The first problem ... apparently they aren't planing on adding capturing of non-final variables. This is a PITA since a lot of anonymous classes are using just that by boxing those vars in final arrays ... which is the kind of boilerplate I could do without, but I guess readability of code is not a priority (oh, the irony).
The second problem ... the proposal is not final, but from what I've seen the "Function type" has to deal with primitives, and they are going to do that through code-specialization ... and if that's the case, it would be yet another case where they are introducing exceptions in the language (like it's the case for arrays or for operator overloading). I'm not even going to mention the "special" syntax introduced for collections.
The third problem ... since we are talking about fork/join, it would be best to leave the constructing of the query to the designer of the framework, therefore returning the syntax tree of a closure (instead of the method refence) would be really useful. The proposal doesn't include such "futurist" notions though (LISP's quote is very cutting-edge after all).

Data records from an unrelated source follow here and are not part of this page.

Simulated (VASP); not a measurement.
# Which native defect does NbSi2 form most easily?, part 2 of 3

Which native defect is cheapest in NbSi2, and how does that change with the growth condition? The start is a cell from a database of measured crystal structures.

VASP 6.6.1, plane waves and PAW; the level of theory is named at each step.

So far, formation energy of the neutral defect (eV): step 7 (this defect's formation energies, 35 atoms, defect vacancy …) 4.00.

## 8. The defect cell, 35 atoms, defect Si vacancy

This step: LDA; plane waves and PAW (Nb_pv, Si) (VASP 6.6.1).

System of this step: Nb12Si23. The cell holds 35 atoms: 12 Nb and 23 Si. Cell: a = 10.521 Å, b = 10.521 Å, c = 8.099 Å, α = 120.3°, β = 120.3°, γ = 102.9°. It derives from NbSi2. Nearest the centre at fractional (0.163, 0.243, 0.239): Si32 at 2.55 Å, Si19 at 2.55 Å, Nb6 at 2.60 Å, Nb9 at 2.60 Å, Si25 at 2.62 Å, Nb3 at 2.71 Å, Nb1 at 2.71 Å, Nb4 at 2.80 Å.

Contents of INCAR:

The fourth problem ... it would be best to deprecate Java in favor of something else running on the JVM. But what chances would a language have that isn't totally different (in which case it would diverge from the type system, therefore slow or with interoperability problems) or that doesn't have feature-bloat to differentiate itself from Java (like Scala, which IMHO it's an abomination). The point being that adding features to Java makes life harder for everyone (including people using/developing other languages). Why not concentrate on advancing the JVM instead? Still no tail-calls, still no stack-allocated objects (with escape-analysis not delivering on its promise), and invoke-dynamic is one whole year away from being released.
And closures are a language feature that happened long before Java appeared, and it's been talked about it ever since the start. See this article about "Microsoft's delegates" ... http://java.sun.com/docs/white/delegates.html
Now they want to add closures because that's the only sane way to work with fork/join frameworks? No shit. It saddens me because it took a really loooooong time for them to realize this ... design by committee at its best.